Wednesday, February 4, 2015

Curiouser and Curiouser

One of the greatest gifts a teacher can give a student is the gift of curiosity.  I am sure we could not number the amazing discoveries and scientific breakthroughs that were achieved because of a basic sense of curiosity.

And curiosity is about asking questions that you do not know the answer to.

When you think about it, the early Christians must have had far more questions than answers when they thought about who this Jesus person really was; when they looked at what he did; when they thought about what he said.

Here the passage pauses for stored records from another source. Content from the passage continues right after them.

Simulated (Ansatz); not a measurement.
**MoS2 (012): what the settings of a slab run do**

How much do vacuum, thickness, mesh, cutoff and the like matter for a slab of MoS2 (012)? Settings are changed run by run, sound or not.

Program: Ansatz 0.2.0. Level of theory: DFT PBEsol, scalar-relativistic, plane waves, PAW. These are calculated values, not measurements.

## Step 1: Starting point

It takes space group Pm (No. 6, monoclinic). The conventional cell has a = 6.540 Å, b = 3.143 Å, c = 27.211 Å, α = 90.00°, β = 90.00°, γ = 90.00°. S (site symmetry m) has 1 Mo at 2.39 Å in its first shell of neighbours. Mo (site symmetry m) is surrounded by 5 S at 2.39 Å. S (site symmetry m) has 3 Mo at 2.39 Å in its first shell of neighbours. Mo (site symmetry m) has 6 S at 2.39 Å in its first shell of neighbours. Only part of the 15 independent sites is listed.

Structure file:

One of the things that I am increasingly convinced of, although I might have thought differently years ago, is that we should not be any different from those early Christians in our day and age, some two thousand years after Jesus sojourn among us.  When we read the Gospel stories we need to cultivate a healthy curiosity that leads us into new insights about Jesus.

In a sense, Mark takes his readers on the same journey that those first disciples of Jesus experienced.  The disciples had many questions before they had answers.  Mark does the same.  He does not present readers with a Nicene Creed or a Westminster Confession and ask us to agree with the content.  He stirs up our curiosity.

With evangelical fervour, Mark wants his readers – even us – to become fascinated with this Jesus of Nazareth.  The questions that Mark will not let rest are:  

“What is going on here? 
“Who is this Jesus?  
“From where does he get such power?”

The first disciples journeyed with a man called Jesus, listened to his teaching, wondered at his loving deeds, became acutely aware of something exceptional at work, and had to formulate their own faith in response.  Mark wants us to take the same journey, and find the surprises that they had found. 

Mark is saying “Find out for yourself!”

There are three little scenarios in the selection from Mark’s Gospel that we read today.  In these and the few stories that precede these, Mark is trying to arouse our curiosity about this man Jesus.

Mark is a royal herald.  He is the announcer of good news for the people.  Yet he does not do this by presenting his readers with a doctrinal summary of the nature of Jesus. 

Mark tells it in story and leaves us with the questions:

     Who is this Jesus? 
     What do you make of him? 
     Does this person fit your normal categories? 
     How do you explain his charisma? 
     What is the source of his wide-ranging power?”

Those who first believed in Jesus did so because of what they heard with their own ears and saw with their own eyes.  Their faith did not arrive neatly packaged in a creed, but possessed them bit by bit as they journeyed with him through stories like these.  Maybe in our evangelism we should remember that.

Research on how people come to faith today shows that it is not primarily through up-front preachers.  Instead, people most often come into faith through friendship with a person of faith who one way or another “witnesses” to their faith.  By witnessing I don’t mean seizing every moment to put in a high-pressure religious word, but by living the faith and quietly and lovingly speaking about it at the appropriate moment.  This is often much more about how to live than it is about what to believe.

Those who take the plunge and join this journey will find for themselves who this Jesus really is.  His charisma will work in their lives.  The ‘demons’ will be sent packing, the ‘fevers’ of secular life will lose their power, a new sense of purpose will drive them and a new compassion for humanity will grow.  Then, later on the journey, our common creeds and doctrines may then become joyful affirmations; not as the cause of faith but as an expression of such faith.

The story of Jesus as told by Mark is both simple and profound.  Likewise the story of Jesus as lived by us and told by us is should be simple yet profound.  If we are faithful, and not embarrassed about its simplicity, but live it humbly and joyfully, then those around us are more likely to be brought to that profound wonder and light that follows the question: Who is this Jesus?


So never be embarrassed by the simplicity which lies at the core of our faith and never try to avoid the profound complexity of it by pretending that you have all the answers to every question.  Be frank and be true, and then the evangelical questions will be raised by the way you simply and lovingly follow your Lord.